Bent v. Inhabitants of Hubbardston

138 Mass. 99 | Mass. | 1884

Devens, J.

It is provided by the Pub. Sts. c. 157, § 104, that, in the order for a dividend on an insolvent estate, “ the following claims shall be entitled to priority, and to be first paid in full in their order: First, All debts due to the United States, and all debts due to and taxes assessed by this State, or any county, *100city, or town therein.” We concur in the plaintiff’s view, that the taxes collected by Warren, the insolvent, as town collector, ceased to be taxes eo nomine, and constituted a debt due by Warren to the town. “The word ‘debts,’ ” says Mr. Justice Hubbard, in speaking of the insolvent law, “ in the statute, is used in its broadest latitude.” Brown v. Lamb, 6 Met. 203. Gray v. Bennett, 3 Met. 522. Lothrop v. Reed, 13 Allen, 294. The words “ debts due to ” and “ taxes assessed by ” being connected conjunctively in the statute, it would not seem possible to construe it in any other way than as providing that they are alike preferred debts. They cannot be limited to debts due for taxes assessed from those to whom they are assessed. The plaintiff urges that, when, by the St. of 1862, c. 183, § 11, counties, cities, and towns were first added to the list of preferred creditors, the reason was expressed to be “ so that county, city, and town taxes shall be entitled to the same priority or preference as state taxes are now entitled to in cases of insolvent debtors ; ” and that, although these words are omitted in the Public Statutes, we may properly recur to them in construing the present statute.

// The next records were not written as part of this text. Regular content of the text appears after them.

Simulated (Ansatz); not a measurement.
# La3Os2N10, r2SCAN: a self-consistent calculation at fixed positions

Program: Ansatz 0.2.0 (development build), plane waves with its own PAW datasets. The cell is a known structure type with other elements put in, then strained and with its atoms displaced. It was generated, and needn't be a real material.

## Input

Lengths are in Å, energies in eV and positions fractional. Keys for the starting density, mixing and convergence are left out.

The provisions of the Public Statutes were certainly intended as a reenactment, without change in the law as it previously existed. Drew v. Streeter, 137 Mass. 460. It was the intention of the commissioners, as stated by them, to express in the text of the revision the existing laws according to their understanding of them, in such a manner that no existing rights should be changed. ¡Report of Commissioners, 3. When there is substantial doubt as to the meaning of the language used in the Public Statutes, the statutes as they previously existed afford, therefore, a most valuable guide in their construction. But when language is clear, we cannot look to the earlier statutes to see if an error has been made by the Legislature in its understanding of them, as there is then no room for the office of construction. Baker v. Atlas Bank, 9 Met. 182, 197. Holbrook v. Bliss, 9 Allen, 69, 76. Lewis v. United States, 92 U. S. 618, 621. Even if the meaning it has affixed to the earlier statutes is different from that we should attribute to them, that which it has adopted, if clearly expressed by the Public Statutes, is controlling. If the language of the statute, as it now exists, were susceptible of two constructions, an argument drawn from the statute as it was *101formerly expressed (should we adopt the meaning given to it by the plaintiff) would be conclusive. United States v. Bowen, 100 U. S. 508. But it is impossible for us to say that the explicit language used in the revision was not so used for the very purpose of removing any doubt which might have been caused by the expression in the St. of 1862, relied on by the plaintiff.

In this view, we do not deem it necessary to consider what is the proper construction of the statutes as they existed before the enactment of the Public Statutes. Bill dismissed.